David Pye: The Nature of Design


When I'm painting, I'm also pining, for I shirk other responsibilities while fulfilling my repainting one. The rest of my little overwhelming universe does not freeze until I find time and focus to attend to them. They continue unsupervised, yellow-blooming clover conspiring to overtake my lawn, the annual purslane bloom taking root. The side of the house I'm painting is presently living up to my highest standards of maintenance while the rest of my existence slums it. I only have so much to contribute and, as David Pye reminds, the requirements conflict and cannot be reconciled, always have and always will.

The notion that I should be able to keep up, to not merely juggle all those chainsaws, but to simultaneously operate a hot half dozen of them, that seems to be the source of the problem.
But it's a persistent notion, one tangled up with my self-esteem generator. Every success seems counterbalanced with some embarrassing failure, each peak mirrored with a trough of roughly equal magnitude. I'm not merely damned if, but damned when, unconditionally, because the conditions defining success also always conflict and defy reconciliation. There's no getting ahead, ever, and also no winning.

A studied sort of blindness fills in for every imagined unconditional. I can revel in my progress only if I find the energy to utterly ignore the always accompanying shortcomings. Love, I suspect, has more to do with such blindness than anything. One does not love in spite, but because, primarily, eventually, because one's chosen to accept the divine contradictions, the whole irreconcilable package, rather than insist upon one or the other. One comes to simply not register the shortcomings, to not make such distinctions. One grows blessedly blind to them.

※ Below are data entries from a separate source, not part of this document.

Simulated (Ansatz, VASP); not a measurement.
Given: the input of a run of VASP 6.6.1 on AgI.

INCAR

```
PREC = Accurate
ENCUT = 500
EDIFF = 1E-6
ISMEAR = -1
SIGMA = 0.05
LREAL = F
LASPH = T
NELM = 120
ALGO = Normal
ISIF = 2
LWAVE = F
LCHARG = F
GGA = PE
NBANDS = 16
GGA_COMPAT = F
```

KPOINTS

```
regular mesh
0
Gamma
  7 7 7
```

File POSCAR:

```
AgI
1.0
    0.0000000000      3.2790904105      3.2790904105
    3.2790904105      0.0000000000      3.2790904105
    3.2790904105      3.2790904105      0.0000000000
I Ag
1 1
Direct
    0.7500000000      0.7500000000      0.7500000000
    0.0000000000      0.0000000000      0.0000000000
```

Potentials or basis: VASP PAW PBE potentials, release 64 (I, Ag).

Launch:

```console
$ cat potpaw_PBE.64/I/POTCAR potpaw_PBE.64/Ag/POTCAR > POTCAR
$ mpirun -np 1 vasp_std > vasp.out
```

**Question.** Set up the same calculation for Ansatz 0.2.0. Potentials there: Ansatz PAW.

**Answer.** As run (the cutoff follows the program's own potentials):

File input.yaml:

I start most days still hoping to bridge the unbridgeable chasm. I too easily imagine that this day will find me finally successfully balancing my most urgent irreconcilable contradictions. I receive a few enlivened and reassured hours before finally, once again, accepting that it probably ain't happening again. If anything, I've become quite skilled as disappointing myself, at accepting such inevitables. Maybe this is what it means to be more fully human, to nurture graceful acceptance rather than endlessly wrestle with irreconcilable differences. Choosing one means that I must ignore the other, and this seems the simple price of decisiveness. The alternatives seem to require acceptance of endless irresolution, for to not choose foregoes even successes' fleeting illusions. I might one day come to better appreciate my many shortcomings.